All Software Engineering Is Knowing When To Stop
Toni Morrison once said: “All art is knowing when to stop.”
Morrison was a Nobel Prize-winning novelist. But before that, she spent 18 years as an editor at Random House. She wrote her books before dawn. During the day, she cut other people’s work. She was a great writer because she knew what to remove. The first draft is never the finished product. What you cut matters more than what you keep.
I’ve been thinking about this lately. Not about writing. About software.
We Had Slowness, Not Discipline
For decades, writing code was slow. It took real effort to turn an idea into working software. That effort forced you to think. Before every feature, every abstraction, every “nice to have,” you had to ask yourself: is this worth building?
We thought that was discipline. We had process. We had code reviews. We had standards. But looking back, a lot of what we called discipline was just slowness. The effort of writing code did the thinking for us. We just didn’t notice.
Then AI made code generation fast. Really fast. And the slowness disappeared. What came after wasn’t a tooling problem. It was a gap in discipline that was always there. We just couldn’t see it before because everything took so long to build.
AI didn’t break engineering. It showed us how little engineering some teams were actually doing.
Code Is The Aftermath Of Thinking
There is an order to building software. Requirements first. Design second. Code last. Code is the output. It comes after the thinking, not before.
When code was hard to write, you couldn’t skip the thinking. If the ticket said “add a filter,” you built a filter. You didn’t build a filtering framework. The cost of over-building was days of work, so you kept the scope tight. You asked: what do we actually need? You wrote it down. Then you built exactly that. Well, some of us did. I’ve seen people over-building before AI too.
AI changed this. Code is now so cheap to generate that it’s easier to just build something than to think about whether you should. Why write a spec when you can prompt the AI and get working code in five minutes? Why keep the scope tight when the AI will build you a whole framework for free?
So teams skip the thinking. They go straight to generating code. They prompt, they tweak, they ship. What arrives in the pull request is technically correct, well-structure and solves a problem nobody properly defined.
“Let’s see what comes back” is not engineering. It’s vibe coding with better syntax.
The Problem With Plausible Code
Here’s the thing that worries me most: AI doesn’t write bad code.
If it did, we’d catch it. Bad code breaks tests. Bad code fails in review. Bad code is easy to spot.
AI writes code that looks right. Clean syntax. Good patterns. Error handling included. Sometimes it looks better than what a senior engineer would write. In isolation, it’s impressive.
But “looks right” is not the same as “needs to exist.”
I see this a lot. A ticket comes in for a simple change. What comes back is the change, plus an abstraction layer, plus configuration options for future use cases nobody discussed, plus caching because “we might need it later.” The engineer isn’t being lazy. They’re being thorough or that’s what it feels like when the AI generates all of it in two minutes.

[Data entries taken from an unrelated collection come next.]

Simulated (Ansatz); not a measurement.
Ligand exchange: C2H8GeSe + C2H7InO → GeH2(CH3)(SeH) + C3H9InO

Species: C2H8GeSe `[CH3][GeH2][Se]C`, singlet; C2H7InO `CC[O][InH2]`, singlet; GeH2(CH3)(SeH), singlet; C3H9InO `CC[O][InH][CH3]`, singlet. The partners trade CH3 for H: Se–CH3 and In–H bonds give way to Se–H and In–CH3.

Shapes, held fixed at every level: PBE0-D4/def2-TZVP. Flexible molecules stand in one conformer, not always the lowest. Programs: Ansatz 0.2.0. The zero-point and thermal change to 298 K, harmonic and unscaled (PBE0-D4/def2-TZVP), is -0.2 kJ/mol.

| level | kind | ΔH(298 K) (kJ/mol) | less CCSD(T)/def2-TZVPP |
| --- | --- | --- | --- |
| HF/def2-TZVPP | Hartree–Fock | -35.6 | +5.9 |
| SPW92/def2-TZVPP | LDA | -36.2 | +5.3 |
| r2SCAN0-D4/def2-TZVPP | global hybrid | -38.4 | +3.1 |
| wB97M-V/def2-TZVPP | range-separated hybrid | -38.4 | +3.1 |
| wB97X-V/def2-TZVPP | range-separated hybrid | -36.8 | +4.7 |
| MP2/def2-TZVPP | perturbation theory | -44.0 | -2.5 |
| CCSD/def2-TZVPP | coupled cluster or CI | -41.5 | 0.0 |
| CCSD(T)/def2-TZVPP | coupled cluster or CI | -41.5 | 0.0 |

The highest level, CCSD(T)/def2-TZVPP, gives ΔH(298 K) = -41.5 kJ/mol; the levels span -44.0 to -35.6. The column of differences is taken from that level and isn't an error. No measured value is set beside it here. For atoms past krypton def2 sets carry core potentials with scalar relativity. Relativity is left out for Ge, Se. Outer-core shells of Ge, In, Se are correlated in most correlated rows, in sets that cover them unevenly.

But someone has to maintain that code. Someone has to understand it six months later when it breaks. And the cost of maintaining unnecessary code is the same whether a human spent a week writing it or an AI generated it in a minute.
The cost of generating code dropped to zero. The cost of owning it didn’t.
Code that looks right passes review without questions. That’s what makes it dangerous.
Morrison’s Approach
Morrison taught writing at Princeton for almost 20 years. She was tough. But not in the way you’d expect. She didn’t ask her students to write more. She asked them to explain why what they wrote should exist.
Every sentence had to earn its place. If it didn’t serve the story, she cut it. It didn’t matter how good it was. If it wasn’t needed, it was gone.
I think about this when I review pull requests.
Software needs the same approach. The question isn’t just “does this code work?” That’s the easy question. The real question is: “does this code need to exist?”
The role of the senior engineer is changing. A few years ago, the best engineer was the one who could build the most complex system. Today, the best engineer is the one who looks at a pull request and says: “This works. But half of it shouldn’t be here.”
Less about writing code. More about stopping code.
The Fix Is Upstream
AI is not the problem. The problem is that teams stopped thinking before they started building.
Teams that already had good specs, clear requirements, and a clear definition of “done” before AI arrived? They’re fine. AI just makes them faster at what they were already good at.
Teams that depended on the slowness of coding as their safety net? They’re in trouble. The safety net is gone and nothing replaced it.
The answer is not to slow down AI. That’s not going to happen. The answer is to bring back the thinking that should happen before anyone opens an IDE.
Specs first. Requirements first. A clear answer to “what are we building and what are we NOT building” before any code is written.
Code without a spec is just typing.
This is not a new idea. Every methodology ever invented says “define requirements before you build.” We just never took it seriously because the slowness of coding covered for us. That cover is gone now. Without the discipline of thinking first, AI will fill the gap with clean, well-structured, completely unnecessary code.
Knowing When To Stop
The best engineers I’ve worked with at AWS, in gaming, across every team I’ve led share one thing. They write less code than you’d expect. They solve the problem and they stop. No extra frameworks. No “while I’m here” additions. No building for problems that don’t exist yet.
They have what Morrison had. They know when to stop.
AI gave us the power to generate code at the speed of thought. But it didn’t give us the judgement to know when we’ve generated enough. That judgement is human. It’s what separates an engineer from a code generator.
Your team needs to develop it. Your reviews need to enforce it. Your culture needs to value the person who removes code as much as the person who writes it.
All software engineering is knowing when to stop.
Most teams just never had to practice it before.